I don't want to wear you out with excerpts from Robert Blair Kaiser's book about Tom Doyle, Whistle. I do encourage you to consider buying it, because the proceeds from sale of the book go to groups like SNAP who are doing the important work of assisting survivors of religious sexual abuse. I encourage you to buy the book and read it for that reason, and also because it provides a good overview of the way the abuse crisis has unfolded in the Catholic church — though, as I tell Jerry in a remark here today, I do have my own strong reservations about how Kaiser treats the issue of homosexuality. I hinted at some of those last summer when I wrote a review of Kaiser's book about Pope Francis and the Jesuits.
I may say more about this down the road. My tendency is never to undercut solidarity with people and groups that deserve my solidarity. And so I am concerned not to criticize too harshly a book whose proceeds go to abuse survivors, since I am determined to stand in solidarity with survivors.

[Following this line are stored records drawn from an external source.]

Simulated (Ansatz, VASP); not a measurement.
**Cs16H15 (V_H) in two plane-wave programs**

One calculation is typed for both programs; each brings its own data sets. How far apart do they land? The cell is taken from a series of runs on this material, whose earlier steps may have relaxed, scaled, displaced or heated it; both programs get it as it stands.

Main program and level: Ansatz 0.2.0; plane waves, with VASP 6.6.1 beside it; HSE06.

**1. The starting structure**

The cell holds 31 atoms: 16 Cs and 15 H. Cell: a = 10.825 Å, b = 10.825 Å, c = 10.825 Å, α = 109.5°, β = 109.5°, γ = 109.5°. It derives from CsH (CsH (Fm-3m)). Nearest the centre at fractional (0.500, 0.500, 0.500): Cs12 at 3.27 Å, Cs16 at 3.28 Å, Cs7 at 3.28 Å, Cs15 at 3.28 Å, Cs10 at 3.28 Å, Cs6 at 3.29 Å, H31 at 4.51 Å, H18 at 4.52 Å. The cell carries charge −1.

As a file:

On the other hand, I have long seen it as my responsibility as a theologian to seek and try to speak the truth in season and out of season, and there's a very important conversation that needs to be continued within the Catholic community about the easy, glib way in which gay priests were immediately scapegoated by Catholic leaders when the abuse crisis broke wide open in 2002 — a diversionary scapegoating technique designed to deflect attention from their own horrific handling of the situation. And further discussion needs to take place about the way in which that diversionary meme has been popularized in the media, including the "liberal" Catholic media, and even in some segments of the community of survivors.
Meanwhile, here's another passage that catches my eye in Tom Doyle's introductory essay in the book, which is entitled "To the True Heroes — The Survivors":
This pope's overtures to victims are grounded on three decades of courageous efforts by survivors. Without these efforts nothing would have changed. Survivors have changed the course of Catholic history. They have accelerated the paradigm shift of the Church of the past to the Church of today. If this Church is to be known not as a gilded monarchy of increasing irrelevance but as the People of God, the change in direction hinted at by the pope's words and actions are crucial, and if he does lead the way to a new image of the Body of Christ, it will be due in great part because the survivors have led the way for him.
~ Tom Doyle, in Robert Blair Kaiser, Whistle: Tom Doyle's Steadfast Witness for Victims of Clerical Sexual Abuse (Thiensville, WI: Caritas, 2015) (p. iv).
And that, of course, puts me in mind of Australian bishop Geoffrey Robinson's insistence in his book Confronting Power and Sex in the Catholic Church: Reclaiming the Spirit of Jesus (Dublin: Columba, 2007), "If a better church one day emerges from this crisis, it is they alone who must take the credit for creating it" (p. 225). Robinson's book continues to deserve attention because as early as 2007 he was making the very important point that the concept of forgiveness should not be used to silence and disempower abuse survivors, and that there's such a thing as forgiveness given too early (pp. 219-225).